October 14, 2012

The comic writer's secret

It has come to my attention the secret to a less detailed face in cartoons. I never once put thought to the idea that illustrators would put less detail in a characters face in order to better allow the reader or watcher to relate or implement themselves into the character and make better relations to their personal life. I, myself found it harder to understand McCloud's essay after he mentioned what troubles we would have after he made himself look more detailed. I found myself more focused on the character and who he could be then on the content of the reading. I had to go back and re-read things because I was no comprehending as well. The character became a distraction for me once he brought it to my attention.

This idea of "amplification through simplification" did not come to my discovery until I sat down to re-read Locke and McCloud in order to write my Short Critical Discussion. The more simple something is brought out to be, the easier it is understood. At the beginning of this unit, when I first read Locke, I wrote in my weekly discussion that simplification may not be the key to human understanding. I thought that when things were simplified that it had them lacking necessary detail for true understanding until I was shown first hand visually through McCloud's cartoon. It has now come to my attention that in order to initially understand the basic of an idea, it must be stripped down to it's most simple form in order for understanding. Then, later on, if the idea is grasped and further detail is wanted, that is when the complexity can be brought in.

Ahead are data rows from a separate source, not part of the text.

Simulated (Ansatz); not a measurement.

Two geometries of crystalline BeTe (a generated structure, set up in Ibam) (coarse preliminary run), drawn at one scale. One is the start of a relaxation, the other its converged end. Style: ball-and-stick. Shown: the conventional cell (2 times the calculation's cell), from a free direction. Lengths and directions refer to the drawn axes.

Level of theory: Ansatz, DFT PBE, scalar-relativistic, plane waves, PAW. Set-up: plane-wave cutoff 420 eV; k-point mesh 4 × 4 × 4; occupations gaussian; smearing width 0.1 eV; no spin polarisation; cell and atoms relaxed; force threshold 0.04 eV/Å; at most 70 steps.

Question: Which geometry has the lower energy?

It is interesting how you can have an opinion of something and then so quickly change your view when you put yourself in that position to physically put it to the test.


Josh Johnson said...

I wouldn't say that the more simple something is brought out to be that the easier it is to be understood. I would rather say that the more simplified something is, in terms of the faces that McCloud talks about the more relatable they are. The more relative the images become. The process of amplification through simplification lets me see the abstract rather then the literal. Which allows for me to identify with the image, it captures the essence of the picture rather than the general image. This Allows for readers to be more self involved into the comics. Since study show that we see ourselves in majority of the things we do, that it relates to our "self". it also leads to another question that i wrote in my SCD. "If the author was illustrating a comic and had a certain view or opinion that is trying to be made does that limit the language that is being perceived?" In my opinion In a way it does but I feel like interpretation depends on the situation. I love your point where you state your opinion about how you thought if things were simplified it lacked detail for true understanding. Which is why many people over edit, and use too many detail i think in cartoons and animation these days.

Drea Fetchik said...

I feel like when you are speaking of complex ideas sometimes the examples to hosts you use (like in this case a cartoon character) you have to use something simple so that such a complex things can be comprehend and not over shadowed by the details of the example/host.

I really like when you said "to initially understand the basic of an idea, it must be stripped down to it's most simple form in order for understanding." its like the concepts of learning words. To learn how to say or read a word you need to know how to spell it, to know how to spell it you need to know and understand the concepts of letters.